Using jellyfish count --threads on a distributed network

gmarcais / Jellyfish

A fast multi-threaded k-mer counter

Other

471 stars 136 forks source link

Using jellyfish count --threads on a distributed network #48

Closed SteveGoldstein closed 9 years ago

SteveGoldstein commented 9 years ago

I am running jellyfish on a HTCondor high-throughput distributed computing pool.

For different sequencing projects, I will want to run it with different values for the --threads parameter. For example, for some projects, I might split the work into a small number of multithreaded jobs, but for a project with many small FastQ inputs, I might get higher throughput with --threads 1 because the pool has many more single-thread node available.

How should I build jellyfish to support this?

Do I need to build it on a node with multiple cores? with the maximum number of cores that I will use? Or can I build it on a node with a single core?
What flags do I use for configure and make? Do I need to use
make -j where N is the maximum number of cores that I will use?
Is there a way to check whether a given binary supports multithreading?

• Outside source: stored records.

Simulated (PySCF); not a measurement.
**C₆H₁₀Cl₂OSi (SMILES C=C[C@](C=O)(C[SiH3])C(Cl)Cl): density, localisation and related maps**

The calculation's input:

Thanks, Steve Goldstein University of Wisconsin-Madison

gmarcais commented 9 years ago

HI Steve,

I think there is some confusion between the compilation and the running of jellyfish. Let me answer your questions:

Regardless on which machine you built Jellyfish, it will support multi-thread operation.
The -j flag of make only concerns make. Regardless of the -j switch, the same executable will be created.
Every Jellyfish program support multithreading.

The number of threads used by Jellyfish is set at run time with the -t (or --threads for the long version) switch. So jellyfish count -t 1 ... will use 1 thread, jellyfish count -t 16 will use 16.

It is up to the script you submit to Condor to determine the number of threads to use and pass the proper switch to jellyfish.

Hope this clarifies things.

SteveGoldstein commented 9 years ago

I now know how to determine if a process is running on multiple threads (by looking in /proc/PROCID/tasks) and confirmed jellyfish --threads works for the binary I'm running.

Previously, I looked at the output of ps and top and didn't see evidence of multiple threads --- hence my question.

Thanks for clearing this up.

gmarcais commented 9 years ago

You can ask ps or top to display information for each thread, instead of per process information. See the man page. Also, if you look in top, if a process uses more than 100% of CPU, that means it uses more than 1 core.

SteveGoldstein commented 9 years ago

Hi,

Running jellyfish dump -t N or --threads N returns an error:

    dump: unrecognized option '--threads'
    Use --usage or --help for some help

I get a similar error for jellyfish merge.

Steve

On 11/09/2015 07:25 PM, gmarcais wrote:

Every Jellyfish program support multithreading.